Byron Shire mayor Simon Richardson has admitted he had no idea that his staff approved a major corporate event on Clarkes Beach – a decision that is not only inconsistent with Council’s alcohol-free beach policy but may also set future precedents.
Echonetdaily received numerous complaints upon the construction of the temporary structure from Thursday.
Cr Richardson told Echonetdaily he first learned of it late Thursday afternoon through social media. ‘I immediately asked for information,’ he said, ‘which I received at about 4pm. I will move a mayoral minute that this never happen in this way again. I have been assured it is a one off.’
The Last Drinks in Byron group, who are lobbying for earlier closing times for the town’s venues, have asked Council to please explain.
The letter reads, ‘Our members have alerted us to the existence of a number of floored temporary structures which are currently being erected on Clarkes Beach.
‘We understand that it is being erected for an NZI Insurance Company function today May 30 and that alcohol will be served on the beach.
‘Can you please let us know the criteria for allowing private functions to be held on the beach, how often this might occur and the criteria used for lifting the alcohol prohibition?
‘Will the beach continue to be an alcohol-free zone or is the council changing its policy to allow alcohol to be served on Byron beaches?
Occasional activity: Council
‘An occasional activity to support Byron as a conference destination,’ is how Council’s director of corporate and community services, Mark Arnold, described the decision to lift the alcohol ban and allow the private function.
‘[But] Council strongly supports the beach remaining primarily for public use and will ensure that it is not spoilt through function usage. Fees received from the function will go back into the Crown Reserve and the improved maintenance of the iconic beachfront for everyone in the community.’
The applicant, Ben Kirkwood from the Beach Cafe, defended the event, telling Echonetdaily it was well managed, adhered to stringent council guidelines and created no impact on the beach.

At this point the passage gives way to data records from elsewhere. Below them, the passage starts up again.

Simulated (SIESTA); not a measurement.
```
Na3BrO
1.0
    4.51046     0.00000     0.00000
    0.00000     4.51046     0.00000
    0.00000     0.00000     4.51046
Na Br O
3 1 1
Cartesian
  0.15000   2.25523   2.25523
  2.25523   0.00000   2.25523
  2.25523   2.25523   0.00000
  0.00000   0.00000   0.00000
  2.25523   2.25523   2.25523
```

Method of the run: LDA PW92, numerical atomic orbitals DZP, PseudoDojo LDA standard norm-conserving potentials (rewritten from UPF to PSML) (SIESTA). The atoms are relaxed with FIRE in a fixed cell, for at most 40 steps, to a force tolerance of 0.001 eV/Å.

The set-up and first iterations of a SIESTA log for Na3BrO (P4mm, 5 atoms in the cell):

Mr Kirkwood also spruiked the economic value of high- yield visitors to the region.
‘While we appreciate and understand why there is some fear in the community that these events might now happen on a regular basis, the truth is that people visiting Byron Bay for business make up less than four per cent of all visitors to our Shire; this is far less than the NSW average of 17 per cent (source: Destination NSW).’